Occupy leader Alex Chow granted UK study visa despite conviction over storming of Hong Kong government HQ
Chow secures permit for course at London School of Economics, but doubts remain over when he will be able to join as Department of Justice seeks review of his three-week suspended jail sentence
The British government has granted a student visa to Occupy movement leader Alex Chow Yong-kang, ending fears the permit would be denied after his conviction for unlawful assembly over the storming of government headquarters at the start of the 2014 pro-democracy protests.
Chow, 26, announced on Saturday on Facebook that he had received the visa on Friday. However, he won’t be able to leave the city immediately owing to a court date on Wednesday.
In July, he was one of three protest leaders found guilty of unlawfully entering the area known as Civic Square, a fenced off site outside government headquarters, on September 26, 2014. The incident took place just two days before the “umbrella movement”, a street occupation that lasted 79 days, kicked off in its campaign for what organisers called “genuine universal suffrage”.
Last month, Chow was handed a three-week jail sentence, suspended for a year. At the same time, two other Occupy leaders, Joshua Wong Chi-fung and newly-elected lawmaker Nathan Law Kwun-chung, were sentenced to community service orders of 80 and 120 hours, respectively.

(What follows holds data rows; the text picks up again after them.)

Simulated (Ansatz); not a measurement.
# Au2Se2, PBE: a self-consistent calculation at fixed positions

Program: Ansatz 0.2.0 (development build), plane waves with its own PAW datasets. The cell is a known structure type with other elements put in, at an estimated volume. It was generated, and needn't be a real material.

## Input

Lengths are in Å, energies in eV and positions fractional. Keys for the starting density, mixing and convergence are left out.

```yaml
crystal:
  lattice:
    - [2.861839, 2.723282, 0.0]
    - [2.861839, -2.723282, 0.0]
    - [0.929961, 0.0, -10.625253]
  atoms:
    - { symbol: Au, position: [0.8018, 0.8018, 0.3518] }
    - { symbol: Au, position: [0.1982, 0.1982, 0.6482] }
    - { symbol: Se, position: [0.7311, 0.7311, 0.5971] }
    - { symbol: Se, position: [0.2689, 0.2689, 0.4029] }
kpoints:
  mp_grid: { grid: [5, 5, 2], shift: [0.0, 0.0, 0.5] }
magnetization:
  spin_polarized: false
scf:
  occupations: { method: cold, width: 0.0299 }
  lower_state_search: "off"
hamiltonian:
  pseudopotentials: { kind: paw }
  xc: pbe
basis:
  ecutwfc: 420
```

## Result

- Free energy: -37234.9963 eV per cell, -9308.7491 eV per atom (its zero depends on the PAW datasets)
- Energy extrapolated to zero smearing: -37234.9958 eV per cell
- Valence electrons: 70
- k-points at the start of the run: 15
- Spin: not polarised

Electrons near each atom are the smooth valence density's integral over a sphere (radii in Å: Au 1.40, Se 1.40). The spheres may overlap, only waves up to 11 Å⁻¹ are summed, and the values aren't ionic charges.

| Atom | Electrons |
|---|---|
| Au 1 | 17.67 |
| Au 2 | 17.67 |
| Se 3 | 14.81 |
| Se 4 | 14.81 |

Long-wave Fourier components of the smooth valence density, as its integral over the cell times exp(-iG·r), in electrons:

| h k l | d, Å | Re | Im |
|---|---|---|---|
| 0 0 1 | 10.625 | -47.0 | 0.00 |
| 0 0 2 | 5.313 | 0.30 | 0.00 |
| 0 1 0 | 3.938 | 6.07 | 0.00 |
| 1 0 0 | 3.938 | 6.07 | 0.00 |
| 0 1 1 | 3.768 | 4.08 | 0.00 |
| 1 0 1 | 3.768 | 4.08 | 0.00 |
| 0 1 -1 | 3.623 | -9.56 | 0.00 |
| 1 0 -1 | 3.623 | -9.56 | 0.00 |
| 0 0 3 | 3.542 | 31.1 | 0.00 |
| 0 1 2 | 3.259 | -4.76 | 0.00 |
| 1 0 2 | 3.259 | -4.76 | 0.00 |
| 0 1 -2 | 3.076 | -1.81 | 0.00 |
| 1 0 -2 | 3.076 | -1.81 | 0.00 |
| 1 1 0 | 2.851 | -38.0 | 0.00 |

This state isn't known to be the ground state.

The Department of Justice is now seeking a review of their sentences in an attempt to impose more severe penalties, which could involve immediate imprisonment.
“I consulted my lawyers and the latest legal advice is that I can only leave Hong Kong after the trial,” he told the South China Morning Post on Saturday night. “Whether I will be able to leave or not, I don’t know. I’ll have to wait and see.”